Lapping the processor is the process of slowly and carefully sanding off all the nickel covering the CPU die (aka the CPU slug) in order to expose the copper core. By removing the layer of nickel and creating a smooth surface of copper there are less barriers for the heat to pass through and dissipate on the heat sink. Even without liquid cooling, lapping the CPUs will lower your CPU temps by a few degrees!

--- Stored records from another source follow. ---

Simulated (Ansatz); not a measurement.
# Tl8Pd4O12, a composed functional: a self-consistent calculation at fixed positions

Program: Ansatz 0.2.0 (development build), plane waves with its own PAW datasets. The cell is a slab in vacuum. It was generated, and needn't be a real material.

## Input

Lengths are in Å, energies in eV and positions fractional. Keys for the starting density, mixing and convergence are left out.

Before we get started, there are a few things you should keep in mind:
  • 1 - Don't sand too much off the die.
    2 - Clean the processor of any metal flakes after sanding the slug.
    3 - Be careful not to bend the pins on the processor while handling it.
The following instructions were posted by Cyn on the old BP6.Com Message Board:
  • 1 - Purchase wet/dry sandpaper in the following grits: 220, 320, 400, 600, 1500 and 2000 for the finishing polish.
    2 - Find a perfectly flat surface (using a window pane works well). The flat surface is crucial so that you evenly sand the slug.
    3 - Tape the 220 grit sandpaper to the glass and spray some water on it.
    4 - Cover the processor with tape (leaving the die exposed) to protect it.
    5 - Start sanding and occasionally wipe the paper to remove the metallic grit. Sanding slowly and evenly it took me about 10-15 minutes to remove the layer of nickel from the slug.
    6 - Tape the 320 grit sandpaper to the glass and sand the slug for about 10 minutes, wiping the paper occasionally.
    7 - Same as step 6, but with 400 grit paper.
    8 - Same as step 6, but with 600 grit paper.
    9 - Same as step 6, but with 1500 grit paper.
    10 - Same as step 6, but with 2000 grit paper.
Now you can reinstall the processor. Make sure that there is no metal dust or flakes on the CPU before installing. I used compressed air to clear my CPUs of anything. Before clamping the heat sink, apply a thin layer of Arctic Silver thermal paste to the CPU for optimum CPU/heat sink continuity.

[ I did this to my Celerons running in my BP6 machine and my temps dropped from about 48c-49c to around 43c-44c at 100% CPU load. ]

(The CPU slug on the left is covered with a thin layer of thermal paste, and you can see the CPU uncovered CPU slug on the right is like a mirror after polishing away the nickel and thinning the copper.)